Main Gallery
Chris Appleby
Towards a Wooden O
11 January – 18 February, 2012
Art First is pleased to present the second solo exhibition of Chris Appleby's work. Within his titles lie the underlying themes of his work: The City Staged and Towards a Wooden O encapsulate the imaginary worlds of the City of London and Shakespeare's Globe (the Wooden O), with many stories, theatrical revelations and magical dramas that have become part of a personal mythology to emerge from the painter's London studio.
A catalogue accompanies this exhibition, published by Churchill College, Cambridge for a preview of some of the work, with an essay by Andrew Brewerton, Principal of Plymouth College of Art and Honorary Professor of Fine Art at Shanghai University. His thoughtful exploration of Appleby's practice and sources throws light on a thirty-year career which began at the Royal College of Art, when Appleby was a fellow student with Eileen Cooper, who is also represented by Art First, and with whom he shares a profound admiration of Ken Kiff.
Brewerton sums up the exhibition thus:
At first brush, these works might appear to present the very lineaments of figured pictorial narrative. Our encounter is with recurrent motifs pictured on paper and board, or occasionally in small painted sculptural assemblages, including human and animal characters (a lieutenant, Lilith, Peter Quince, an ass, an unicorn and others) invented or deriving from sources as diverse as Shakespeare and film noir, epinoia and kabbalah, or Giordano Bruno and movie Westerns.
They occur in interchangeable snapshot scenari: stage platform settings, cityscapes, an orange grove, a chariot, a barque. In their jarring complexities, as with pulp, American comic book, or film narrative forms, they conjure, alloy and enmesh moral, political, psychological or erotic possibilities, for which there would here however appear no prior screenplay.

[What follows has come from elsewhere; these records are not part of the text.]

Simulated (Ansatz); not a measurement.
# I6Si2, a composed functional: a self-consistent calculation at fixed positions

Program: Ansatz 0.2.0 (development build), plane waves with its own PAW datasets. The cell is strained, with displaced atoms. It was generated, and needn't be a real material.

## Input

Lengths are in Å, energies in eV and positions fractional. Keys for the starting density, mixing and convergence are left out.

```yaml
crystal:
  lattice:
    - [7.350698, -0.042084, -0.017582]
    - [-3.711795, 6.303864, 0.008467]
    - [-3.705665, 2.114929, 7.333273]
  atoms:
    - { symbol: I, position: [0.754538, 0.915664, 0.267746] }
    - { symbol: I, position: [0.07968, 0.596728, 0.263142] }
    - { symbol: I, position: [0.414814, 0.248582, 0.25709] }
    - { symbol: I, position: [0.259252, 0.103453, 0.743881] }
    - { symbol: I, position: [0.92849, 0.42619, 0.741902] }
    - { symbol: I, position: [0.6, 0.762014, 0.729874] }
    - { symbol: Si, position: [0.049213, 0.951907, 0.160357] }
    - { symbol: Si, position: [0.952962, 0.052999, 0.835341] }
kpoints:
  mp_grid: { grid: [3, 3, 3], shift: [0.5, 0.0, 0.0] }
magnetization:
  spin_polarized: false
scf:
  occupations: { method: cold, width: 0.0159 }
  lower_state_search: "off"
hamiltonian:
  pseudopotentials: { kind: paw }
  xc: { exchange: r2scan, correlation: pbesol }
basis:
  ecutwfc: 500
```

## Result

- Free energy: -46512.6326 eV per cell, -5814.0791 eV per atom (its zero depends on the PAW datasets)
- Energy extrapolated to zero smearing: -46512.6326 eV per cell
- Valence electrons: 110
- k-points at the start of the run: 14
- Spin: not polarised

On occasion words and names are scratched-in as a kind of hand-drawn floating sgraffito cartoon caption. Such words occur as disembodied oneric voices, hardboiled or half-remembered – the gumshoe voice-over, or a garbled dream of A Midsummer Night's Dream – for, unlike Shakespeare's 'rude mechanicals', Peter Quince, Nick Bottom et al, Appleby's unspeaking figures seem fated to perform a dumb-show of recurrent, seemingly unspeakable nightmare.
Appleby's paintings are suggestive, not merely in their narrative content, but in their rich and intuitive use of material. Clay slip, silver and gold leaf, graphite, collage and other materials join the paint in what the artist likens to musical improvisations and to alchemy:
You can dramatise your work or it can be the drama of what just happens... The theatre is like the alchemist's crucible... For me, conjuring up an image is part of that alchemical process, as well as a physical object. It is a dramatic object, it includes psychology... the painting studio is a theatre.
Paintings on board or panel are accompanied by smaller works on paper, and there is one striking woodblock print which makes a link to an earlier 'book' of ten colour woodcuts called Joey Two Streams which explored Joey's dilemma with his job in the City Police Department. This is a beguiling body of work, pertinent to the times in which we live and work, and infused with gentle ironic, humorous observation.